Having decided what we want students to achieve by the end of the year, we need to work out how we are going to inspire them to achieve it. We know that role models are important, but how do they influence students, and how can we use them in the classroom? These four papers each taught me something important about role models.

Parents or pop culture – who do kids look up to?

Kids all look up to rappers, Love Island contestants, and sports players – right? Well, not quite. This dated but interesting paper analyses the role models of a group of 8-13 year olds in the USA. They found that young people tend to choose role models whom they knew personally. Parents came first. Boys were more likely to choose male role models and African-American and white children were more likely to choose role models who looked like them. The authors suggest that a lack of available role models in the media for girls and other ethnic minority students meant they were more likely to choose role models who differed from them.

Anderson, K. and Cavallaro, D. (2002) Parents or pop culture? Children’s heroes and role models. Childhood Education 2002 (78-3), 161.

Can you choose their role models for them?

So what makes a role model? This thorough review emphasises that a role model is chosen by the individual, not foisted on them by others. An individual must see a potential role model as relevant to them and their lives in some way. But this does not mean they have to know them personally – Harry Potter or Marie Curie might act as role models. Individuals try to become more like their role models, or, perhaps, less like them – sometimes people determine to be as different as possible from a role model who sets a negative example. Role models come in many varieties. We may admire everything about them, or just one quality. We may follow the detail of their actions or gain a broad sense of their charisma, and they may be peers or superiors. Role models set standards for a person’s behaviour: but they are chosen by the individual student, not the teacher.

Gibson. D. (2003). Role models in career development: New directions for theory and research. Journal of Vocational Behaviour. 65 (134-156)

Can role models influence specific behaviour?

Students choose their own role models, but teachers may helpfully introduce them to potential candidates. In 2015 the Behavioural Insights Team tried using this to encourage students to apply to university, comparing the effect of a role model with offering information about the financial benefits of attending university and the support available. Financial information made students less likely to apply – perhaps because students had a clearer idea of the costs – whereas a talk from a potential role model made them significantly more interested in university and more likely to apply.

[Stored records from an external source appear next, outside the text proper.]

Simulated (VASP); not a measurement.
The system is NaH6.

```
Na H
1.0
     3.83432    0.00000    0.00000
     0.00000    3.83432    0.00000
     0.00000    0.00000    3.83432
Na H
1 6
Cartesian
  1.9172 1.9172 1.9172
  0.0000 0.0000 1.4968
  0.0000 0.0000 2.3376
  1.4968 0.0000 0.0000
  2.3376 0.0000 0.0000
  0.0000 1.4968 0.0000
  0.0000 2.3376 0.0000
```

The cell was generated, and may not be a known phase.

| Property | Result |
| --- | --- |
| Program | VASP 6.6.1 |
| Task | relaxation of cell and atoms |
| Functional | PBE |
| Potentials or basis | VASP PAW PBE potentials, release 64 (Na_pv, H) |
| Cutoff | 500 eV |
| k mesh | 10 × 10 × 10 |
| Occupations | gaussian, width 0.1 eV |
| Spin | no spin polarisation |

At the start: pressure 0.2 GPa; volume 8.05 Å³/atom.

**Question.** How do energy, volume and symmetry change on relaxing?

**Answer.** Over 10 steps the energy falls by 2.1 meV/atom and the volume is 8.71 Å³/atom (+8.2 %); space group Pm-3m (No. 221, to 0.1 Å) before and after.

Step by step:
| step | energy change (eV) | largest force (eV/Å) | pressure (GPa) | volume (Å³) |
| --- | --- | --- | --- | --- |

Behavioural Insights Team (2015). Behavioural Insights and the Somerset Challenge

Do students need to meet their role models?

The 2015 trial by the Behavioural Insights Team required class time and the services of former students, but more recently they tried a simpler approach. They targeted students with high grades at schools where few students attend competitive universities and sent letters from students of a similar background at a top university, emphasising how much these universities valued students like them. When students received two separate letters – addressed to them at home and at school, from two students – they were much more likely to apply and much more likely to be accepted: 88% of their additional applications resulted in an accepted offer. This underscores the point that students need never meet a role model if they can see the relevance of their example.

Behavioural Insights Team (2017). The Behavioural Insights Team Update Report 2016-17.